Shakespeare And History
May 30, 2012 by Special To Personal Liberty
A few months ago, a public library rejected my free talk about William Shakespeare. The talk was based on my newly published book, Shakespeare Suppressed: The Uncensored Truth About Shakespeare and His Works (2011). It is a history book, filled with contemporary facts about Shakespeare with more than 600 footnotes.
Was my talk rejected because people are no longer interested in a man who wrote plays more than 400 years ago? No, that can’t be the case because people continue to attend Shakespeare festivals all over the United States. And new Shakespeare biographies are published every year and people are buying them. And Stratford-upon-Avon, the supposed birthplace of Shakespeare, is still the second or third most popular town visited by tourists in England. No, Shakespeare is as popular as he ever was.
So why would this public library reject my free historical talk, complete with slides? A library representative told me over the phone that my talk would offend a staff member at the nearby Shakespeare theater. I wasn’t allowed to know this person’s name. I was also denied the simple courtesy of getting this in writing, after making several requests.
How odd that a theater company’s staff member could block a public library event! Why should his or her opinion about a Shakespeare history book matter?
But, alas, this is not an unusual reaction. Theater personnel and English professors often get testy whenever the Shakespeare authorship question is brought up, which is the theme of my book. They routinely ridicule those who justly declare that there is no evidence that the Stratford Man was a writer during his lifetime.
Apparently, it doesn’t bother them that only scant posthumous evidence connects the Stratford Man with the great author. They also don’t seem to care that the Stratford Man never claimed he was the great author, and that his family and descendants didn’t either. And when he died in 1616, no one noted it, even though the Shakespeare plays and poems were highly regarded and extremely popular.
What are the facts about Shakespeare’s literary career? Two hundred years of scholarship has turned up nothing. Did Shakespeare leave behind one letter or anything in his handwriting? No, yet letters from many now obscure Elizabethan writers do survive.

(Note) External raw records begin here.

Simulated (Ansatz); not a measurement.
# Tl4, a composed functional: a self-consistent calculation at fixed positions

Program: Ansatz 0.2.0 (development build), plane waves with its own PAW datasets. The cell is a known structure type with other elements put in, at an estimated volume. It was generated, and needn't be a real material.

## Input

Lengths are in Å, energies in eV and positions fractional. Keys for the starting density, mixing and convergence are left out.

My simple explanation for these blanks is that “William Shakespeare” was someone’s pen name. I say this because many contemporaries implied, in print, that the name was an alias and that the great author was a nobleman. These are the documented facts that I lay out in my book. And the great author openly described himself as a highly ranked courtier in his sonnets and in his little-known poem “A Lover’s Complaint.”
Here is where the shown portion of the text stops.